Mega-Washington-Oregon-Idaho, however, does make sense geographically. The three states make up most of the Columbia River basin in the US as well as its slice of the Oregon country, and their combined population in the present day would be only 13.5 million, pretty big but not a mega-state like OTL's California is (and OTL's Texas is turning into).

One positive side-effect of the different state borders in the West, I feel, is that they lead to a lot fewer states with tons of mostly empty land yet very few people. I wonder if the changes to the Senate and the Electoral College might have affected this, with the party in power feeling less pressure to grant statehood to a bunch of little states that would be guaranteed to swing their way every four years.

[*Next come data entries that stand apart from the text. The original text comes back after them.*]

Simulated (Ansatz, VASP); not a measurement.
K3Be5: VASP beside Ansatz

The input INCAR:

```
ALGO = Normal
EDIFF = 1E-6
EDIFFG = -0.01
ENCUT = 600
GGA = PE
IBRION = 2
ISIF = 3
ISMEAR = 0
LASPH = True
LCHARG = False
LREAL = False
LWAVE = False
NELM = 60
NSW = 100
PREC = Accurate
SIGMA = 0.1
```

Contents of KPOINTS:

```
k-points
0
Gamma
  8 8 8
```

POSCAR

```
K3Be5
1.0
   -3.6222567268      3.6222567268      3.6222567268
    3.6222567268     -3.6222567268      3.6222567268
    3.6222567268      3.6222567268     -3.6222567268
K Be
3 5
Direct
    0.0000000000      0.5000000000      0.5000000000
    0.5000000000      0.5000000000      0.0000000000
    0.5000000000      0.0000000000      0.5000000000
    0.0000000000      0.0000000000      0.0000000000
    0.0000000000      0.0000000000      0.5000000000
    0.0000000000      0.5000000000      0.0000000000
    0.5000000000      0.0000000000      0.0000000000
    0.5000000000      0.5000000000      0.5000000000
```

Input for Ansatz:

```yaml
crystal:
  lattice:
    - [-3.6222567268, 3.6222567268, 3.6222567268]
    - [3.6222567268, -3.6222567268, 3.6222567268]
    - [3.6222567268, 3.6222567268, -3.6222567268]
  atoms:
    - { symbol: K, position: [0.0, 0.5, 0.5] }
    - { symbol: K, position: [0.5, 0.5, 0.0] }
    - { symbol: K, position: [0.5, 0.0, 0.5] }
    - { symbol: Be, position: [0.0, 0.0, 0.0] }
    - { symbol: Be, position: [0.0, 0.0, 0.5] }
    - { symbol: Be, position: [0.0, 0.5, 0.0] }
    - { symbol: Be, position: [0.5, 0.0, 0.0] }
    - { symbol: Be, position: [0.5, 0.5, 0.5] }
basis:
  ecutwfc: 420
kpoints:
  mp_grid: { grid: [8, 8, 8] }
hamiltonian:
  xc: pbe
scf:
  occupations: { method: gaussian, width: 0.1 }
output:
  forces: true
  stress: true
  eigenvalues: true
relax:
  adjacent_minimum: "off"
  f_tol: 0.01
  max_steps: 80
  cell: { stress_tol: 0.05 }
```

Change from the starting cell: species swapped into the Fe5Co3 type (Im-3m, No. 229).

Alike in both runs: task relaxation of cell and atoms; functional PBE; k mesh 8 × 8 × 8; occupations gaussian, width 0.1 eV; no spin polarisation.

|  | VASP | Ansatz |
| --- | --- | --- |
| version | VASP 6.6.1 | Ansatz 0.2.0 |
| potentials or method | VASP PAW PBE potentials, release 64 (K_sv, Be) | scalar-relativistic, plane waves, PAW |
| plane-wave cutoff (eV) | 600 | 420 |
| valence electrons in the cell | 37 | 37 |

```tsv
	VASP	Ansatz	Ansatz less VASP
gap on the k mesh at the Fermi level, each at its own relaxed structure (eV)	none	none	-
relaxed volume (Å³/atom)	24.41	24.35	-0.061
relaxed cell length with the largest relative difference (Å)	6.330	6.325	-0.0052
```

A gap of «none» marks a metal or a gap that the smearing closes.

Also, you said earlier that there were 47 states, yet I only counted 43.
 

All good thoughts. Just quickly on the number of states, the map doesn't include the states of Dominica and Samoa (OTL Dominican Republic and American Samoa) so it should total 45 rather than 43. When I did my update on the US leaders I had in mind that the giant Utah would be divided into three states as in OTL. I'm afraid that just reflects that I'm still tinkering with it. The number of states isn't going to ever be terribly important tbh so this layout might change.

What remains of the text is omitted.